The season ends with Buffy having to stab Faith, putting her in a "permanent" coma. The Mayor does ascend into demon form at Sunnydale High School graduation, and to kill him, the gang blows up the school with him in it, simultaneously killing the evil creature and fulfilling the dream of many disgruntled students throughout history.
Also in the final episode, believing that his life with Buffy can only be destructive to her, Angel leaves Sunnydale (to live in L.A. and to star in his own spin-off series). (Though no mention was made of it at the time, regular character Cordelia Chase made the same move.)
Season four begins with Buffy and Willow enrolling at Sunnydale University. As the first three seasons dealt metaphorically with the struggles of high school students, in season four the series creators set out to do the same with college (and non-college post-high school life), dealing with issues of leaving home, redefining family relationships and friendships, and striving to adapt to more complex responsibilities and social pressures.

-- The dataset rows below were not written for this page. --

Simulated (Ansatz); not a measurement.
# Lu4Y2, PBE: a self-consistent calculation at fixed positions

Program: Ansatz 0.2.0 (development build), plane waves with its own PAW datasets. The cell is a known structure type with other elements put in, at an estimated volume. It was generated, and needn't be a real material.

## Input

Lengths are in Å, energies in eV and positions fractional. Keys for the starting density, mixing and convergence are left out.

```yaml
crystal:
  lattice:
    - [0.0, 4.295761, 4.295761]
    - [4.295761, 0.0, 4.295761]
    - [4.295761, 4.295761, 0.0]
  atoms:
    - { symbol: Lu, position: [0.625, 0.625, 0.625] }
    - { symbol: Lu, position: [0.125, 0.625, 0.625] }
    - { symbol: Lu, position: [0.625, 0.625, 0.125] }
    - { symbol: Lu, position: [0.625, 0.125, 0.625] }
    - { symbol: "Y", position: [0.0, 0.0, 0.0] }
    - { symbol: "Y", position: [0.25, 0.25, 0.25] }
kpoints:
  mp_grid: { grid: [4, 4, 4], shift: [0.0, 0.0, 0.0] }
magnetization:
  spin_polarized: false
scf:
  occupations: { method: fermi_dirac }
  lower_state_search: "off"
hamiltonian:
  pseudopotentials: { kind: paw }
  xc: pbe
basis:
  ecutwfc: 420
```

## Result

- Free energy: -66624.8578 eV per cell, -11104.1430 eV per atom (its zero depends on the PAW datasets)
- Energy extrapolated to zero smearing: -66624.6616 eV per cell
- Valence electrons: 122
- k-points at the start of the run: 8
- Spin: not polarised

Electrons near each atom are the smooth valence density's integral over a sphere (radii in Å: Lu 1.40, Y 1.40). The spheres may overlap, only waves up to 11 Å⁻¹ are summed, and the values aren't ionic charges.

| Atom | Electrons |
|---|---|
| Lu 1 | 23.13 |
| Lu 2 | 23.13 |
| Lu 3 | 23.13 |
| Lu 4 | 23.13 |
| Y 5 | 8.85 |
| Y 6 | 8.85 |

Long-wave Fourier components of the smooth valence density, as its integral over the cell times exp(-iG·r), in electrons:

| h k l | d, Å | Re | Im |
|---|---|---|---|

Though Sunnydale U does not rest on a Hellmouth, it soon is revealed to sit above a top-secret military installation, called "The Initiative," which is manned primarily by secretly recruited fraternity brothers. Though it appears at first to be a well-meaning demon fighting operation, it eventually becomes clear that The Initiative is actually designed to perform secret tests on supernatural beings, presumably in a clandestine effort to develop military weapons. Among other things, The Initiative has combined demons, humans, and cybernetics into a prototype super-creature, affectionately named "Adam." Adam escapes The Initiate and, throughout the season, masterminds a plan which would ultimately see all humans either destroyed or turned into demon/cyborg creatures like him. Though Buffy and her friends grow more and more estranged throughout the season, they eventually reunite and defeat Adam through the use of a spell which combines all of their powers into Buffy’s body. Thus endowed, Buffy kills the demon/cyborg, and the entire Initiative is destroyed in the process. Season four also includes a troubled romance between Buffy and college student/Initiative soldier Riley. It also details Willow’s increasing interest in the Wiccan arts, and, perhaps more noteworthy, an ongoing romantic affair with fellow Wiccan student Tara; this homosexual relationship was somewhat controversial, though the show’s creators were determined to treat it in a respectful and unsensational manner. Season four also saw the re-emergence of the vampire Spike as a regular character, who is "neutered" by the Initiative by implanting a microchip in his brain which prevents him from being able to do any physical harm to human beings. This "chip" allowed Spike to assume a place as one of the series' most vibrant and morally ambiguous characters.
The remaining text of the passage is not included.